On Wall Street, the month of July has a reputation for low market volume and a lack of big news headlines. Those trends are understandable considering many Americans take summer vacations, but traders that have written off July in recent years have missed some of the biggest stock market gains of the year.
Heating Up
July has been the second best month of the year for stocks over the past decade, according to LPL Financial. The S&P 500 has averaged roughly a 2.25 percent gain in the month of July over the past 10 years, second only to its 2.6 percent average gain in the month of March. Perhaps the reason investors tend to write off July is because it's sandwiched between June and August, two of the three worst months for the S&P 500 in the past decade.

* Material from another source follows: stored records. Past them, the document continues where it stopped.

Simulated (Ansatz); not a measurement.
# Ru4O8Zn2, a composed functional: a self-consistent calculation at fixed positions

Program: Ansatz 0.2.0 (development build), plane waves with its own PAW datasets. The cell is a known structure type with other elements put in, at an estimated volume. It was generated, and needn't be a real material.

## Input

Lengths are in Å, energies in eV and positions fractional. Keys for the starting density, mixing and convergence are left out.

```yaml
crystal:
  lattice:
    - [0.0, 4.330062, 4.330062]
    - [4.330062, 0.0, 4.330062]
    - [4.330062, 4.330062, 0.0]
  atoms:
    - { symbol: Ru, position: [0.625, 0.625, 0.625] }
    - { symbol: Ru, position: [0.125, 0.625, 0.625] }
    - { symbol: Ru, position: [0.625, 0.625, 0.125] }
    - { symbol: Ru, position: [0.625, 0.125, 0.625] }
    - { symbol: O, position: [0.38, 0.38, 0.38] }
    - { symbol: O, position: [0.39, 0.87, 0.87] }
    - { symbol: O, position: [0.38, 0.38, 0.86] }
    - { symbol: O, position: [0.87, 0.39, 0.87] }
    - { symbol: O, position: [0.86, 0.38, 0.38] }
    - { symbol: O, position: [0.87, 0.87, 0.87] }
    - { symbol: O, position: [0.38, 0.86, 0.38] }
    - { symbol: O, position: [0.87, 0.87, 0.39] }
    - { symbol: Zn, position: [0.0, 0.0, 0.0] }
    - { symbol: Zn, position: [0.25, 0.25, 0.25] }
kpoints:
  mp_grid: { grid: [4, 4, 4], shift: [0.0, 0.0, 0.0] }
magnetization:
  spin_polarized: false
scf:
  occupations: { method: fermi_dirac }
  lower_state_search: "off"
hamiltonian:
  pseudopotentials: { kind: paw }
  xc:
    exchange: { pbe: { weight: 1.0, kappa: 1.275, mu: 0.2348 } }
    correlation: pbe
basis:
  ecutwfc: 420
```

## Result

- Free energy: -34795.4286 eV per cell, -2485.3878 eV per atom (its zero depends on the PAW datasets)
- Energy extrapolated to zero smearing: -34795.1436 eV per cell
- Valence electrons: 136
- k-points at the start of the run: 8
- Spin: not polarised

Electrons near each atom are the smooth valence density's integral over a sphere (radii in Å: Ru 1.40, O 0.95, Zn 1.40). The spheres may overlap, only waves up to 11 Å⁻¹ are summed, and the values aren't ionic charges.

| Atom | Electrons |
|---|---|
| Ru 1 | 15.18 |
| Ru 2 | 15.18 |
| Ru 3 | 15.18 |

Ten years may be a relatively small sample size, but LPL found July is still a relatively strong month for stocks going all the way back to 1950. Over the past 68 years, the S&P 500 has averaged about a 1 percent gain in July, trailing only March, April, November and December.
Why Is July So Hot?
One of the biggest reasons July has been relatively strong is because of second-quarter earnings season. S&P 500 earnings were up 25 percent on average in the first quarter, and consensus analyst estimates are calling for a 20-percent increase in the second quarter as well.
So far in 2018, the SPDR S&P 500 ETF Trust SPY is up just 1.5 percent. If recent history is any indication, the index could potentially double that return in the month of July alone if Q2 earnings season is better than expected.